Bananza is a perfect example of Nintendo getting away with something nobody else could pull off without the whole project collapsing into glitch soup. Fully destructible maps sound like a “cool marketing phrase” until you’re actually playing and realize the game’s design is built around that chaos. It’s dumb fun in the best way, but also shockingly precise. The best compliment I can give it is that it makes other 3D platformers feel like they’re still filling out paperwork while DK is already halfway to the center of the Earth.

  1. Baby Steps

Baby Steps is the kind of game that makes you laugh, rage, and then, at some point, stare at the screen like it just read you for filth. On paper it’s “haha ragdoll walking is hard,” but the longer you play, the more it becomes this brutal little mirror about pride, refusal, and the strangely personal humiliation of accepting help. It’s not a game I’d recommend to everyone, but I would recommend it to anyone who enjoys the specific pain of getting better at something purely because the game won’t let you cheat your way out of being yourself.

  1. Elden Ring Nightreign

Nightreign had big “this shouldn’t work” energy for a while. The loop was fun, but it felt like a side project trying to cosplay as a mainline FromSoftware obsession. Then the support and DLC dropped, and suddenly the whole thing started clicking like a machine that finally got its missing gear. When it’s good, it’s that special Fromsoft flavor of co-op suffering where you’re bonding through shared trauma and weird triumphs. It’s not flawless, but it’s absolutely the kind of game that turns “one run” into “why is it 3 a.m.”

  1. Lumines Arise

There’s something almost aggressively hopeful about Lumines Arise, which feels kind of radical in a year where everything else wanted to be grim, ironic, or emotionally punishing. It’s a puzzle game that treats joy like a mechanic, and I mean that as a compliment. The audiovisual vibe is the point, but the play is sharp enough that it never feels like a screensaver pretending to be interactive. Sometimes you want a game that feels like it’s actively trying to unclench your shoulders, and this one does.

  1. Split Fiction

Split Fiction is the kind of game that tricks you into having feelings while you’re busy yelling at your co-op partner for missing a jump. It starts with a setup that feels like it’s going to be cheesy, then slowly turns into the kind of co-op adventure that makes you look over at the other person on the couch like, “okay yeah, this is why we play games together.” It’s constantly changing mechanics, constantly surprising, and weirdly sincere without being corny.

  1. Pokémon Legends: Z-A

Legends: Z-A is basically “what if a single city was a whole region,” and somehow that works because Lumiose becomes this layered playground of rooftops, parks, alleys, and weird little corners where you’re always discovering some new thing to chase. The cast helps a lot too; it’s not just a parade of trainers you delete and forget, it’s a living roster that gives the place personality. Also, Mega Evolutions are still the easiest way to make my inner 12-year-old start clapping like a seal. I am not above this.

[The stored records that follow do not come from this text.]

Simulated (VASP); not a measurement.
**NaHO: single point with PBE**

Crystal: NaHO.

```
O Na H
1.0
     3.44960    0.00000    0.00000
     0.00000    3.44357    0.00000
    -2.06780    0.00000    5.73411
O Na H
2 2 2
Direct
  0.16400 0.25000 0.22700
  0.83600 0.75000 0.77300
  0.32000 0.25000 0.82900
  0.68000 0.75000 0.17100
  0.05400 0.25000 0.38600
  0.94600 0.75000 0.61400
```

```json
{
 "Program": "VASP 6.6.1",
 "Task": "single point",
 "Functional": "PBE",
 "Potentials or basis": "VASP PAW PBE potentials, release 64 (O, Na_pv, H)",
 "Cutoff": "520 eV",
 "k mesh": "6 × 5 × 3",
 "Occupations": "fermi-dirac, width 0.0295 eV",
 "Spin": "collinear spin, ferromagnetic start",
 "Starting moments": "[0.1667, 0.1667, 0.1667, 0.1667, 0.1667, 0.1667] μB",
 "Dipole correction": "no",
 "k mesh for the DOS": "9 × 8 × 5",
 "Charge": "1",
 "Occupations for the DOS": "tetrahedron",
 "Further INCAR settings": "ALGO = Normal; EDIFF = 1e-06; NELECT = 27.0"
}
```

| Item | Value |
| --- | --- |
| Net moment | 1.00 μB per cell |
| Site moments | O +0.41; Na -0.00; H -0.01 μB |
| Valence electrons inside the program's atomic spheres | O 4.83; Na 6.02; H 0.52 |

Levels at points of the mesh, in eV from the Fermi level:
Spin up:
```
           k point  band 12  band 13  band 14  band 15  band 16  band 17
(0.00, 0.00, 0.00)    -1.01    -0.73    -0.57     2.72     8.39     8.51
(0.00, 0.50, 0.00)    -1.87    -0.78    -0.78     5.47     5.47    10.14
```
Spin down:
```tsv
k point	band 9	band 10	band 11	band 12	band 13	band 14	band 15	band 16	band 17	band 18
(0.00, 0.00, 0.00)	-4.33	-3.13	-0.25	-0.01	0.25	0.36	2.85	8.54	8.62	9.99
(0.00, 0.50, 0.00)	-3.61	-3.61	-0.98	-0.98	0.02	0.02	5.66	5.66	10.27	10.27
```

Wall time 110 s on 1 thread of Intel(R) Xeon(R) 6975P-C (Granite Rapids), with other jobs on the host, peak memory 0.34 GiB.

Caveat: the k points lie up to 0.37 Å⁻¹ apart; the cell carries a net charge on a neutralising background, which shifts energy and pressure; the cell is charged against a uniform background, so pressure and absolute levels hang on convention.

  1. Shinobi: Art of Vengeance

Shinobi: Art of Vengeance is that rare “revival” that doesn’t feel like it’s apologizing for existing. It’s stylish, snappy, and built around movement and combat that feel satisfying in your hands, not just in a trailer. The Metroidvania-lite structure works because it gives you space to get obsessed with mastery. It’s the kind of game where you start out flailing and end up feeling like you choreographed violence for a living.

  1. Arc Raiders

Arc Raiders is proof that extraction shooters don’t have to feel like they were designed by someone who hates joy. The risk/reward loop is still there, the tension is still there, but there’s a weird friendliness to it when things align. It’s also just a great-feeling shooter in the moment-to-moment, the kind where you can tell the developers care about how it plays second-to-second, not just how it monetizes month-to-month.

  1. The Outer Worlds 2

The Outer Worlds 2 is the rare sequel that actually feels like it listened to feedback without sanding off personality. It’s bigger, smoother, and more flexible, but the real win is the companions. They feel like actual people with opinions instead of morality meters glued to your party slot. I love RPGs that let you be a disaster in multiple flavors, and this one gives you room to roleplay without constantly smacking your hand away.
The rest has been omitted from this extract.